When I first listened to the tune, I was bopping my head along to the beat, started thinking about the lyrics I was hearing and thought, “Wow! This is solid advice. And these words are kind of breaking my heart.”
During a recent chat at CMT’s offices in Nashville, Evans assured me it was a normal reaction to the single.
“It’s sad,” she admitted. “It’s a breakup song. But that’s what I love about it, and what I think is so creative about it is that the music is happy almost and that the melody is happy.”
But those lyrics cut like a knife! As a woman, I have to say I loved it. Heck, I’ve been in that situation before — the one so beautifully described in the song where a lover puts his or her heart in dangerous hands and has to face the consequences. And there’s great comfort in hearing that someone else has been there, too.
And for Evans, that was just one of the many draws of the song.
“There’s such a place for this type of music for these types of songs,” she said. “Women love to hear about their heartache, what’s going on with them. It’s funny because ‘Slow Me Down’ and ‘Put My Heart Down’ are both songs that … the author, the one singing the song is strong.”
True, but both her last hit single and this current release are also different in their own ways, too. Still, they carry that important message of inner strength.
“‘Slow Me Down’ is saying, ‘If you won’t change, if you won’t do right by me, then hurry up and slow me down’ — meaning just walk away from me,” Evans said. “This is not good.

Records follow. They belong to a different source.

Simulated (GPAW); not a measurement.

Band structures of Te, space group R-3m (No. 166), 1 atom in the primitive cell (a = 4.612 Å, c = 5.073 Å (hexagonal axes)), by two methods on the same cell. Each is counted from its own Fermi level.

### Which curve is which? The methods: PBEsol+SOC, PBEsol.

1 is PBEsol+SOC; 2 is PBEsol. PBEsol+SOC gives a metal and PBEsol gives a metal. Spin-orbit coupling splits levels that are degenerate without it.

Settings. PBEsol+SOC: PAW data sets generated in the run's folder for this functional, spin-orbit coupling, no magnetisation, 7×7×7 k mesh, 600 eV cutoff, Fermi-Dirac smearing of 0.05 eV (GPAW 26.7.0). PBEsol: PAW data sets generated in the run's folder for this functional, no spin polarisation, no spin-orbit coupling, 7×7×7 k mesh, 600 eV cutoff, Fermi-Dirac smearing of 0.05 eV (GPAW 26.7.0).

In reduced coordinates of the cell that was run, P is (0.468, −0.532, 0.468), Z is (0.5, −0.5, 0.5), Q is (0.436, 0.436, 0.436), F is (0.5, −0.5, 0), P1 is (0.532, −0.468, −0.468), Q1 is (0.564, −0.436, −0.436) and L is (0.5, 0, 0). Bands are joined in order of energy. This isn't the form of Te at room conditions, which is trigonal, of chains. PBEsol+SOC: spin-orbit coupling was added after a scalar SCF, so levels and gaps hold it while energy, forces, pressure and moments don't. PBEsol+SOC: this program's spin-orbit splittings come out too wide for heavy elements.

“Same with ‘Put My Heart Down’ but in a different way. She’s being a smart girl, saying, ‘I can tell this love is bad for me. So just put my heart down because right now, you’re holding my heart in your hands, and it’s so fragile.'”
That’s a scary place to be, but there’s also a delight in that danger.
“She’s seeing signs that are not good — warning signs — but it’s also fun to keep it going for a while,” Evans chuckled.